Friday, January 23, 2009

Plagiarism

Plagiarism is defined as the intentional or unintentional usage of someone's words or ideas without recognition.  Some examples of plagiarism given on the Purdue website were "buying, stealing, or borrowing someone else's paper, hiring someone else to write a paper, copying large amounts of text without using quotation marks".  Plagiarism is so much easier when using the internet as a resource.  All a person has to do is copy and paste.  A safe way to avoid plagiarism is to give credit where credit is due.  A person can do this buy taking accurate notes from sources by placing quotes with copied text, paraphrase statements and always give credit somewhere in the paragraph, or use direct quotes from a source.   

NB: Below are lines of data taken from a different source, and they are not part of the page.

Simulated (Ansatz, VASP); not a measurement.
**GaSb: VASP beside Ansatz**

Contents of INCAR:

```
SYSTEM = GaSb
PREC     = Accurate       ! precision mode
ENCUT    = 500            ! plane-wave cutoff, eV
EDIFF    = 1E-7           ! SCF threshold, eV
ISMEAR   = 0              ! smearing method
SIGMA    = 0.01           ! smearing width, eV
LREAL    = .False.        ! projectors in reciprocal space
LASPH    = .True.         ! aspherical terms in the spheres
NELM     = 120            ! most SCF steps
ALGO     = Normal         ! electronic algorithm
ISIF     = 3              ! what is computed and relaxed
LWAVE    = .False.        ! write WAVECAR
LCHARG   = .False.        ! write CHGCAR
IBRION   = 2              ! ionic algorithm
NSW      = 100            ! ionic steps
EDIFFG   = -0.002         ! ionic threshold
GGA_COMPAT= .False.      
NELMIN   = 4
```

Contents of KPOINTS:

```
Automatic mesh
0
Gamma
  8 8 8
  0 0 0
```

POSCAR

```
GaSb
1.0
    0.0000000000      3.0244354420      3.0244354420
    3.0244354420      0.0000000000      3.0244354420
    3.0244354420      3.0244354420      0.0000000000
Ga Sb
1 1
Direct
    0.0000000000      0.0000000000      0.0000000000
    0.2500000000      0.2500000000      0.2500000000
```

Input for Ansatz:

When I taught in Birmingham I was the victim of plagiarism.  I had created and posted a webquest on my school's website for my 7th grade science students to complete.  I had a teacher from Mobile county e-mail me and ask if she could use my webquest in her science class.  Of course, I was flattered and gave her permission to use it.  Months later I was talking with a friend of mine the Mobile school system and she was bragging on a certain teachers presentation of a webquest that she had "created"at a system wide meeting.  My friend began to describe the webquest and it sounded very familiar.  I asked her for the address and she gave it to me.  I looked up the webquest and it was mine.  She had changed a few things, but some things were copied and pasted and others were linked straight to my webquest.  The teacher had taken my "made from scratch" webquest, changed a few things about it, and called it her own.  She recieved many rewards (LCD projector, new laptop, etc) for her classroom because she had done such a wonderful job.  I went to my administrator and reported it, but nothing was done.  I wasn't sure at the time how copyright works and if a web based creation would be covered by the law, but after looking at the copyright website I now understand that any work is automatically secure under the copyright law.  Registration is not required.  After my hard work (it took me 3, 8hour days at a workshop to complete the webquest) was stolen and passed off as someone else I began to deny teacher's from other systems to use any of my web based project.  There is no way of monitoring what those teachers chose to do, but I did keep documentation of those contacts.  It is because of dishonesty that good people suffer.  Plagiarism is stealing and is wrong.  Student's should not be the only one's held accountable for what they write.  Teacher's should be held to highest standard when it comes to their work, especially if they claim it is an original work.

1 comment:

  1. I am glad to hear you know about webquest. So bloging is not really anything new for you. I'm so sorry to hear about the theft. You are right, teachers should be held to the same standards as their students. Keep up the great work.